Topics: Home Insulation Royal Commission Report, Abbot Point

STEVE AUSTIN:
The Federal Environment Minister Greg Hunt told Federal Parliament the Government is carefully considering the recommendations, and Greg Hunt joins me now.

Minister, good morning to you.

GREG HUNT: 
Good morning, Steve.

STEVE AUSTIN: 
What is to be considered by the Government now? It's too late - sadly the boys are dead and the programme's shut down. What's left to consider?

GREG HUNT: 
Well going forwards there are very powerful lessons to learn and to implement. And I think that that's extremely important. The most significant finding is also the simplest finding. And that is that these tragedies could have been avoided.

These lives could have been protected and saved had the programme been properly designed and implemented. What does that mean in practical terms? When there is powerful, repeated advice from the experts in the field, we need to listen to it.
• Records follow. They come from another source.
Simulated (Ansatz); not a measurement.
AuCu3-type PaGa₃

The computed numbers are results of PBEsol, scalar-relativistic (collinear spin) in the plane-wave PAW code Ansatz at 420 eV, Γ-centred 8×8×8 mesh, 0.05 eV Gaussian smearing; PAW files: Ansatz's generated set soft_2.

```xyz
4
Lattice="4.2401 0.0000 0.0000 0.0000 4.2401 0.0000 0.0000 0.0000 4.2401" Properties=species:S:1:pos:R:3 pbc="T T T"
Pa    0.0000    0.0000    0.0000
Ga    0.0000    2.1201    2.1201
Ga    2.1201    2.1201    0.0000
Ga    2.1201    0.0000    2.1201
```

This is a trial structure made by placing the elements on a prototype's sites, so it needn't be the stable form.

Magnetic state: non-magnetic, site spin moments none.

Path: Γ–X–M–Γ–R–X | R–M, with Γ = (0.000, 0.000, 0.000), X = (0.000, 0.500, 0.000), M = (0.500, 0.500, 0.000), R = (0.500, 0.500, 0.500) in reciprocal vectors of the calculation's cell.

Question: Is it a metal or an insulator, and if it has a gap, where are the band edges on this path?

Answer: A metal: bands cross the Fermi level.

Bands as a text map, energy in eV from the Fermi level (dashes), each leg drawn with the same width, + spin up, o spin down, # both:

And that's not just within the public service, where there has to be a culture of frank and fearless advice - and that comes not just from below, but most importantly from above - but also listening to experts outside of the public service who were repeatedly saying whether it was State regulators, union officials, or industry leaders, that this system was not safe, was inevitably going to attract cowboys, and that the cowboys would put individuals at risk.

STEVE AUSTIN: 
Ian Hanger, in his report, found the public servants are not giving frank and fearless advice. Why not?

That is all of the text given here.